Here's a picture for you. While empty, serviced lots sit unused downtown, Whitehorse is tearing up popular residential greenbelts to build homes.

Here’s a picture for you.

While empty, serviced lots sit unused downtown, Whitehorse is tearing up popular residential greenbelts to build homes.

Also, we’re in the midst of a housing crisis that has stretched for years - because there aren’t enough building lots available.

Again, look at all the fully serviced, underutilized land downtown.

The city’s hands are tied because the vacant land is privately owned, said Mayor Bev Buckway recently.

Bollocks.

The city isn’t shackled. Not even close.

It has the power to set municipal tax rates. And that same tool can be used to provide landowners with subsidies - a carrot, if you will.

The city could offer tax breaks or subsidies to developers willing to build downtown. It could also penalize speculators who let viable residential properties sit idle.

They could continue to lie fallow, of course, but it would cost the owner a fair bit of coin.

Why?

Because the city is in a bind. And, when you find yourself in such circumstances, you take action to fix it.
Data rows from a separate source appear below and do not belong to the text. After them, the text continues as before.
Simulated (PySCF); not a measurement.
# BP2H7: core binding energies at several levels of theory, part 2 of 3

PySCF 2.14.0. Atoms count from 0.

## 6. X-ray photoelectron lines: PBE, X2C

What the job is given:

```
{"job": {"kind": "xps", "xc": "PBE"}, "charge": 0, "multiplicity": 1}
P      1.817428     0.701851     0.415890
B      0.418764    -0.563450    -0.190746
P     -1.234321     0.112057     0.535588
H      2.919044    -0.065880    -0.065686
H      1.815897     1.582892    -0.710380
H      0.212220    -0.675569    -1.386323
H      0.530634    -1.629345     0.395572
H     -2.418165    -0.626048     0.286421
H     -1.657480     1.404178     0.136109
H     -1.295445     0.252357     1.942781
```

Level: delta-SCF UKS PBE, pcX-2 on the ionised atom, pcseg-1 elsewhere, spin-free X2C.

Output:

Of course, this might make some of those landowners cranky. It might also anger some downtown residents, who fret about the character of their neighbourhood.

But let us look at the alternative.

The city is expanding and plunking expensive infrastructure into virgin land while serviced land sits idle.

That expansion isn’t only expensive to build, it also adds to the cost of running the city - there are more roads to plow, more lights to install and power, expanded bus service ... you get the picture.

Building population density downtown improves business opportunities, is better for the environment and makes the city a much more interesting place.

It’s also a lot cheaper.

This year, the city is raising taxes four per cent. And, to lessen the blow (and the blowback), council has drained city reserves not earmarked for specific projects to $12,000 from $1.1 million.

That’s budgetary sleight of hand that only works once.

Next year? Well, we’ll see.

Bottom line, city council’s decision to coddle landowners sitting on vacant land is costing all of us tens of millions of dollars in development. And more in operational costs. Not to mention the environmental impacts.

By comparison, encouraging the development of vacant lots, through taxes and subsidies, would cost the city next to nothing.

Taxes are going up. And they’re going to keep going up.

Buckway says the city’s hands are tied.

Well, perhaps it’s time we find someone with enough gumption to pick up a knife.